The key driver for markets will be whether this concerning dynamic, where US assets all move up or down in tandem (typical among emerging markets) continues, or whether sanity is restored in the White House and investors faith returns. Under normal circumstances, we would be discussing the labour market and inflation out of the UK this week, and the ECB meeting on Thursday, but these will be overshadowed by the newsflow out of Washington DC. That said, we will be keeping close tabs on the ECB’s discussion on the market chaos, Trump’s trade war and their expected impact on rate cuts. There is little doubt that one of those cuts is coming on Thursday. Much more doubtful will be the Federal Reserve’s ability to follow suit, unless the unpleasant market dynamics we described abate.
GBP
We have been surprised by the sterling underperformance relative to other European currencies, particularly the euro. The UK was slapped with the bare minimum 10% base tariff rate, and its goods exports to the US are only a small part of its mostly services-based trade sector. In addition to that, the monthly GDP figures for February numbers came out much stronger than expected, boosted by broad strength in the services, industrial and construction sectors, which should ease pressure on the government to hike taxes again in the Autumn.
We don’t think that the recent underperformance in the pound relative to the euro will continue for long. Britain’s economy appears well placed to weather the tariff storm, and the sharp move lower in the GBP/EUR exchange rate largely reflects the pound’s high-risk status, ensuring that the return to some sanity in the White House should be bullish for the UK currency. Resilient demand, relatively low exposure to Trump’s tariffs and substantial support from the Bank of England’s elevated rates lead us to consider sterling as the most undervalued of the main Western European currencies.
EUR
The world is looking at the euro as the most obvious substitute for the dollar as a store of value and a safe-haven, with markets that are large and liquid enough to accommodate the inflow. Unsurprisingly, the common currency is the best performing currency worldwide after the Swiss franc since the ironically named “Liberation Day”. The EUR/USD exchange rate is up a whopping 5% since 2nd April, with the gap between the rate on German 10 year bonds and US 10 year Treasuries exploding by around 50 basis points over the same period.

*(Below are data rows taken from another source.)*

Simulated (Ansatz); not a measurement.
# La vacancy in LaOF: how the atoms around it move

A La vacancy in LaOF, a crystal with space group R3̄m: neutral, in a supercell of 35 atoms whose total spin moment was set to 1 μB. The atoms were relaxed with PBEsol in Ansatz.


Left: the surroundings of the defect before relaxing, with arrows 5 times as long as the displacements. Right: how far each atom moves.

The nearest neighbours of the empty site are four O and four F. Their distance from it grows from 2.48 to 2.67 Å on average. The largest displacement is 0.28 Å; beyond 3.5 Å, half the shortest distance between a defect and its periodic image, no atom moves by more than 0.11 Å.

We think that the rally in the euro and the general market mayhem has almost certainly sealed the deal for another interest rate cut from the ECB at Thursday’s meeting, which is effectively fully priced in by swaps. The key focus for markets will be the bank’s remarks on the path ahead for policy, particularly the bank’s communications on how the tariffs may impact the economy in the common bloc. While the tariffs make further cuts highly likely, the Governing Council may refrain from committing to an explicit rate path given the acute levels of uncertainty.
USD
It is just as well that this week is a quiet one in terms of macroeconomic releases and policy news, because these would probably have been just ignored by traders. Investors remain focused on two factors. First, the chaotic trade policies emanating from the Trump administration, where a struggle for control is increasingly evident between the relatively orthodox secretary of the Treasury Scott Bessent, and colourful characters whose understanding of what is going on is more and more questionable, like Navarro or Lutnick.
While the damage to the real economy won’t be apparent for a while, consumer surveys are already showing a dramatic worsening of the growth outlook and a record jump in inflation expectations. The outlook is grim, and the main hope is that further market volatility will convince Trump to listen to Bessent and sideline his more questionable advisors. This could prompt a modest rebound in the dollar.